Wednesday, August 11, 2010

bei jing da xue, First Thoughts

So, I gave in and got a VPN. Seems a single week "off the grid" was just too much for me to take. I don't really care so much about Facebook, I was really more excited to continue my writings here and share photos. The connection here may be pretty sketchy by the time I get to Shenzhen, but as for now it is working wonderfully. The VPN I chose was GoTrusted, which was suggested to me by a former CTLC'er who found it to be the best one.
Ah, Beijing. What an interesting, interesting city. Only here have I ever seen smog so bad I can't see the tops of buildings, seen a child pooping on the street from slit pants, and eaten scorpion and silkworm cocoons....
...all on the same walk home.
This city is one of those that really shines in the aspects that many would find its worst. The traffic, smog, congestion, and overall messiness of the street life is what truly makes this place unique. You can literally get lost in the crowd, which I don't think is always a bad thing. The city I can most closely compare it to in my travels is Athens - you never really decide wether you love or hate it, it always shifts in your mind as new aspects of it come out. Both are the capital ofa country drastically changing, both are crowded and dirty, and both bear an incredible vitality in thier messy reality.

I live in a section of the city called Haidan with all the other Center for Teaching and Learning in China teachers. We teach and take classes at Peking university, the "Harvard of China". It feels pretty powerful to flash my badge to the guards and enter as Chinese tourists snap pictures of thier children standing in front of the West Gate. The children always look bored and the parents ecstatic, as they now have an image of the golden pedestal they wish to place thier child on. Peking University is quintessentially Beijing, in that half of the campus is pristine and historical while the other half is a stark collection of utilitarian barracks.
I am so glad to be able to get on this, as keeping notes of what I did everyday was getting quite challenging. I will update soon with more of my first experiences in the Middle Kingdom.

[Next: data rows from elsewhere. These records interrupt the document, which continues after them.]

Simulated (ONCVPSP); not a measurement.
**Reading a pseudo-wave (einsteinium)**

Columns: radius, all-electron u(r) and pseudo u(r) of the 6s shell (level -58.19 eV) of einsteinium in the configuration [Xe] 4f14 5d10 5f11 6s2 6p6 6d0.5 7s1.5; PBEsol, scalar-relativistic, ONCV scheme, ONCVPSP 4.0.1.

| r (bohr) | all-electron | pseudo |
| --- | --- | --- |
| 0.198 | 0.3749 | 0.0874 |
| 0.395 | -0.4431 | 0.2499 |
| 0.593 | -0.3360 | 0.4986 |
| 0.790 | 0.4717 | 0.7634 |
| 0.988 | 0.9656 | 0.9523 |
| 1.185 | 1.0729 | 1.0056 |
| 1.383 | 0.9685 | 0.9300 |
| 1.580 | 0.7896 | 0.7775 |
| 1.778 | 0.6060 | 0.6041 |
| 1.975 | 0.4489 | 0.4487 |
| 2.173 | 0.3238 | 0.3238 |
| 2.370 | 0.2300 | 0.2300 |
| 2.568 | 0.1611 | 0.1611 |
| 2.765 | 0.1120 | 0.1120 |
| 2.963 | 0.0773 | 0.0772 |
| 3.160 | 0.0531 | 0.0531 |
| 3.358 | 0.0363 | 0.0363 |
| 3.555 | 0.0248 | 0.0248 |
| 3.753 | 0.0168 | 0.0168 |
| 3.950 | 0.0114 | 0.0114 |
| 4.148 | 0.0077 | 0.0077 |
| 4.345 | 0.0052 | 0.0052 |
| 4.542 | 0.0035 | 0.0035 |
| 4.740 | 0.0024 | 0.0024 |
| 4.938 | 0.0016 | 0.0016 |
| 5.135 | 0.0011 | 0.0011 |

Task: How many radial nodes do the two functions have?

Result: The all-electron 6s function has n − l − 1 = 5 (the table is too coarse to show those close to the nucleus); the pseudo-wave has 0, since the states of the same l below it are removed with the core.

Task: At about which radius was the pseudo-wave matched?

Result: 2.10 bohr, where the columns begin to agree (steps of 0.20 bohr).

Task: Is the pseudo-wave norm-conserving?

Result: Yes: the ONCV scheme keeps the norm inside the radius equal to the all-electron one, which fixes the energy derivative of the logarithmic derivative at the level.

Soon to come: Teaching English to Chinese Kids, My Great Wall Trip, Tian'anmen Square, Weird Things I have Eaten (So Far)
wang ke (My Chinese name, pronounced waang kewuh)

1 comment:

  1. One thing you have to do while you're in Beijing: Go see the raising of the Chinese flag at Tiananmen Square at Dawn. That was one of the most incredible things I did while I was over there. I wrote about it on Facebook, and posted a video if you want to see it, but it is so completely worth it. You will literally be the only American there, around 4:30 in the morning (or at least that's when it was when I went, whenever dawn is this time of there, go then). One other American and I went, and we had to walk because the subways weren't running yet. There will be thousands and thousands of Chinese there. At dawn, the national anthem plays over the loud speakers, and the flag goes up, then some military units do manoeuvers. All the Chinese will want to take a picture with you, so be ready for that. I'm sure you've been stared at a ton already.